“It was worse than I thought,” Reggie stated flatly. “What I didn’t realize when I opened up this little fracas, was that the competition started long ago. I nosed around some of my sources. It’s been a dysfunctional fight for the past six months, with not only my three internal candidates, but two others. They are all spread across three departments, so I never saw it.”
“What’s been going on?” I asked.
“Mostly, it’s the subtle non-cooperation of one department with another. Convenient delays, rough hand-offs, missing information. Nothing malicious or brazen, but I have five people working against each other, working against the company.”
“Who’s the culprit?”
Reggie’s demeanor changed. He sat straight up in his chair. The nerve was struck. Chin down, looking over his glasses, furrowed brow, he finally spoke. “I’m the culprit. I tried to create a little healthy competition, but what I created was an environment where individual agendas were more important that teamwork. I created intense internal focus within each department, when I need cooperation between departments.”
“How do we fix it?”
“First, we have to start with the culprit,” Reggie shrugged. “And that would be me.”

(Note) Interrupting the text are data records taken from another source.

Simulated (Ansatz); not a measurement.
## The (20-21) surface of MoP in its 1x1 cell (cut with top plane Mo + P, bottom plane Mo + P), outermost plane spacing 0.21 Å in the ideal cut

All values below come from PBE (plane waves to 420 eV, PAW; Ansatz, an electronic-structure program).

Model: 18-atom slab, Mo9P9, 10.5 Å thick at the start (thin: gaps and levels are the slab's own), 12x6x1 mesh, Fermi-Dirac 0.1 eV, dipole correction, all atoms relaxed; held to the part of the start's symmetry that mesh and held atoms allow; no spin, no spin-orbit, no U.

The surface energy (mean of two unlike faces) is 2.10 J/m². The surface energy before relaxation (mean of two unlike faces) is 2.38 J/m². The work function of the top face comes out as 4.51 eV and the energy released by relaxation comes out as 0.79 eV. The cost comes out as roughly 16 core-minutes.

Tom – an interesting blog on a subject I was just speaking about with another. It has been my experience that once an organization gets beyond about 5 people (and even that might be generous), cross organizational cooperation needs focus. There doesn’t seem to be a ‘perfect’ organizational structure that can eliminate the problems of incentives and information flow. So, the best we can hope for is to create an organization that puts the challenge where we choose to have it.
In this case, there is another element you highlight beyond the challenge of cross departmental coordination. If the organization is designed such that each team can thrive and the whole suffer, is that a problem of structure, incentives, context, or all of the above and more?